In which I share some more…

I have a confession to share with all of you. Not so much a confession actually, more an embarrassing anecdote that speaks volumes about the life and times of me.

I was the biggest eater in my high school class. Literally. I was voted by my classmates to be the female member of the class with the largest appetite, and this was immortalized in the superlative section of my yearbook. I will not deny that there may have been truth to this claim, but to the wise yearbook advising teacher who allowed that travesty of justice to take place, and to all my classmates who thought I would enjoy that illustrious honor, I thank you. There will forever be a picture of me in the VRHS Class of 2001 TRIAD holding several luncheon sized bags of chips. I have not since been quite so proud. And to add to the injustice, I do believe I was wearing a corduroy jumper and cotton turtleneck for said photo shoot, and for that I can blame no one but myself. High school is a cruel and unusual place…

And this is relevant because I went running yesterday morning, and when I returned from my run, I ate a most delightful bowl of rice krispies with banana. I trotted off to work and drank a liter of mandarin orange spicy water, had some melon left over from a client visit, and then didn’t want an unhealthy lunch, and didn’t bring my own from home, so I had a bowl of raisin bran at noon. And that is it, all day. Two bowls of cereal and some fruit might be fine for any normal person, but it is certainly not a diet befitting the biggest eater of the VRHS class of 2001, which is why I found myself bolting from my cube at 5:05 afraid I might pass out from lack of sustenance, and craving an IV of complex carbohydrates for my evening repast. A perfect night for pasta carbonara.

Pasta carbonara should be easy. It is straightforward, doesn’t have very many ingredients, and comes together in minutes. A real, honest to goodness, traditional carbonara sauce contains olive oil, bacon, garlic, egg, parmesan cheese and black pepper. That’s it. No cream or anything else. The final result is noodles coated with tangy, peppery deliciousness. Not creamy exactly, but not oily or greasy either.

that's all she wrote...

that's all she wrote...

The tricky part of this sauce is the addition of the eggs without curdling them. You want the eggs to emulsify with the oil and bacon fat using the heat from the pasta and the oil, but without scrambling them, which is not what we are going for.

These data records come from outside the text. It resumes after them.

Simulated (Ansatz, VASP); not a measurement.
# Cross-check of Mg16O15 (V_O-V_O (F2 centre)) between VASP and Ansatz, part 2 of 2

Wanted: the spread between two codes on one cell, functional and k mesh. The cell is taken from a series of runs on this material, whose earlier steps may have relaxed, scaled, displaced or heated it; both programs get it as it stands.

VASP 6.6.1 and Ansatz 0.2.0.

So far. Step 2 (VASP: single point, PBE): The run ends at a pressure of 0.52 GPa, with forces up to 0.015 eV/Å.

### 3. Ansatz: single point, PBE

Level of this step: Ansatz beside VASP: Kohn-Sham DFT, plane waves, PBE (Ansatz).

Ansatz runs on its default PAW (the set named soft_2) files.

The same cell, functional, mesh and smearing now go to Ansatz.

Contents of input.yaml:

The pasta goes into the boiling water, and then the bacon and olive oil go into a saute pan. The bacon fat is rendered and the bacon crisps up, and then the garlic is added to soften for a minute. All basic so far. When the pasta is al dente, it goes into the pan with the bacon to get coated by the oil. Toss them together and then remove from the heat. At this point I had beaten the eggs and added the grated Parmesan cheese to them, and in order to avoid the scramble, I added a bit of the pasta water to the egg and cheese mixture while stirring frantically. Then off the heat, I added the cheese and egg mixture, and a bit more pasta water, and stirred frantically again to mix them all together. This (hopefully) cooks the egg and the sauce without scrambling them. Then voila! I grated some pepper over the top, plated them in my pasta bowls, sprinkled some parsley and more parm on the top and dinner was served. Success! I had failed miserably at this once before, so I was pretty proud of myself. And it was tasty. Even though I don’t usually like parsley, a little bit on each plate here really creates a nice contrast with the richness of the sauce, so don’t skip that part.

Dinner is served.

Dinner is served.

I think mixing the egg and cheese together, and then adding some pasta water before it went onto the pasta was the trick here. It tempered the eggs a little bit or something. Overall, this came out pretty well. I still could use some perfecting, and I think practice will help immensely, but it was quite good. I had the leftovers for lunch today, and they were fine, but this is one of those sauces that really should be served right away. Leftovers just don’t compute. The reheat doesn’t work out very well. But last night? It worked. And I enjoyed it with the rest of a bottle of Matanzas Creek Chardonnay (2006 I believe) that I brought home from my 30th birthday wine country extravaganza, and that we opened on Sunday night with the cod and didn’t finish. It paired pretty nicely, actually. So there you have it. Carbonara. It was good, it revived me from my trance like state that I was in when I left work, and I was so pleased with myself when the eggs didn’t scramble that I actually raised my hands above my head and did a silent cheer. What more can you ask for on a Tuesday?

Victory!

Victory!

Pasta Carbonara (serves 4 biggest eaters)

Adapted from Tyler Florence on www.foodnetwork.com

2 tbls olive oil (I never really measure this, if you take the cap off the olive oil and circle it around your pan twice, I think that would be about 2 tbls)

4 pieces thick cut bacon, cut into small pieces

4 cloves of garlic

2 eggs

1 cup Parmesan cheese

1/2 cup of the pasta cooking water

Freshly ground black pepper

1 lb long pasta. I used linguine

Handful of flat leaf parsley, roughly chopped, and additional Parmesan cheese for serving

Boil the water for the pasta. Grate the cheese and beat the eggs and mix them together. Cook the pasta to al dente. At the same time, heat the olive oil and bacon over medium heat in a saute pan, and cook until the fat is rendered and the bacon is crisp. Lower the heat to low and add the garlic. Let it soften for a minute or two. You want this to coincide with the pasta finishing its cooking, so lower or remove from the heat at any time to slow the process. Make sure you reserve a half cup of pasta water from the pot, and then drain the pasta. Add it immediately to the saute pan, and toss the pasta with the oil until it is totally coated, one to two minutes. At this time, add the pasta water to the egg and cheese mixture slowly, while mixing constantly, to make a warm sauce. Remove the pasta from the heat, and toss the pasta constantly as you add the egg mixture to prevent scrambling the eggs, and stir until the sauce comes together and coats the pasta. Add the pepper to the pasta and toss well. Portion into 4 pasta bowls, sprinkle with parsley and some additional Parmesan, and serve.